Utah's New Years Day Surprise: Nickel Gas and Diesel Tax Increase
Whether gas prices increase by 4.9 cents a gallon on Friday is clearly uncertain, but here's what's certain - revenue to the state, county and city transportation budgets will increase. "The State Tax Commission estimates it will generate about $76 million a year, with 70 percent going to the state for highways and 30 percent to cities and counties for local roads," writes Lee Davidson for The Salt Lake Tribune.
Unlike Washington, Utah has a Republican legislature and governor (Gary Herbert).
As with other states (see Spokesman Review on seven-cent tax increase in Washington on August 1), the decision to pass on the additional charge is left to the service station.
"I would imagine that it's almost going to be on a retailer-by-retailer basis," said Dave Davis, president of the Utah Food Industry Association, which represents many large grocery chains that operate gasoline stations.[...] "It is such a price-sensitive market that oftentimes people are looking around to see what is happening in the market and will adjust prices" based on what their neighbors do."
The gas tax increase, the first since 1997, resulted from a landmark legislative compromise described by Davidson in a March post: After "raising the gas tax by about 5 cents a gallon on Jan. 1, 2016," wrote Davidson, it would convert it to a wholesale fuel sales tax."
The compromise adopts a House proposal to convert the current [24.5 (PDF)] cents-per-gallon gas tax into a system similar to a sales tax. That allows the tax collected at the pump to increase automatically when gas prices rise.
In his current piece, Davidson describes in more detail the state's gas tax increase history and details how the wholesale fuel sales tax works. Carlos Braceras, executive director of the Utah Department of Transportation (UDOT) indicates where state revenue goes.
Not the only transportation tax to take effect on January 1
In Davis, Weber and Tooele counties, 60 percent of the new tax money goes to cities and counties — but 40 percent goes to the Utah Transit Authority. In rural areas without a transit district, 40 percent will go to cities and 60 percent to counties.
Prop 1 passed in Carbon, Davis, Duchesne, Rich, San Juan, Sanpete, Sevier, Grand, Tooele and Weber counties. It failed in Salt Lake, Beaver, Box Elder, Juab, Morgan, Uintah and Utah counties.
The last state gas tax increase to take effect was in Washington on August 1 (seven cents of the 11.9-cent tax), the ninth state to pass a fuel tax increase in 2015. Eight are listed in that post—the ninth is listed in 'comments'.]

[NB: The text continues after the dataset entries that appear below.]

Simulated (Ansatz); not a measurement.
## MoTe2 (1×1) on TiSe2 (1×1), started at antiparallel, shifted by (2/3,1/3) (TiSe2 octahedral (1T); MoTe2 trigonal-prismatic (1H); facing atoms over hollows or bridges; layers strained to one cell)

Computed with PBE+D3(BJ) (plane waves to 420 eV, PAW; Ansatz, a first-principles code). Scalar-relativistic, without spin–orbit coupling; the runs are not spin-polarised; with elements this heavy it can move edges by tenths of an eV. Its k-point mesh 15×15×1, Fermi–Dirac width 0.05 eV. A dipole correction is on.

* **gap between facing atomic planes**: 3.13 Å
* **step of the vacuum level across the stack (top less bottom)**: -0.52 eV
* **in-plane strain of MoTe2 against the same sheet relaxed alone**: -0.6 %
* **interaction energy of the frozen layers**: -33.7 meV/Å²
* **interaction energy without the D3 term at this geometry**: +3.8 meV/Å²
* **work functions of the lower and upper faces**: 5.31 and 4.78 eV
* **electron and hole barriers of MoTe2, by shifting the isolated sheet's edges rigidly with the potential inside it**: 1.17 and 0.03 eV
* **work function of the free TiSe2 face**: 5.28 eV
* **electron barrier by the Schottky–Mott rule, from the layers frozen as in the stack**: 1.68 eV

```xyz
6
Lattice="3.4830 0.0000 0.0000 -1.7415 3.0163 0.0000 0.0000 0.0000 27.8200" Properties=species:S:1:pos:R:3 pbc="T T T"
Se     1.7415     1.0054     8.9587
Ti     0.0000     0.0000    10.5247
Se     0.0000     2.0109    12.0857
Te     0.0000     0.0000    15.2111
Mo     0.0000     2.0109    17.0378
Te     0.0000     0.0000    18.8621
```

Interestingly, Utah was one of the three states described in a January post, "Three States Hope to Take Advantage of Low Gas Prices to Boost Gas Taxes." Iowa passed a 10-cent increase in February and Michigan was the tenth and final state to boost its gas tax this year: a 7.3-cent increase in November that takes effect in 2017.
With gas prices projected to remain low through 2016, perhaps other states will muster the political will to take advantage of these historic low prices to pass gas taxes next year. While the additional tax may or may not show-up at the pump, as described above, there will be no uncertainty about the additional revenue for state and local transportation budgets.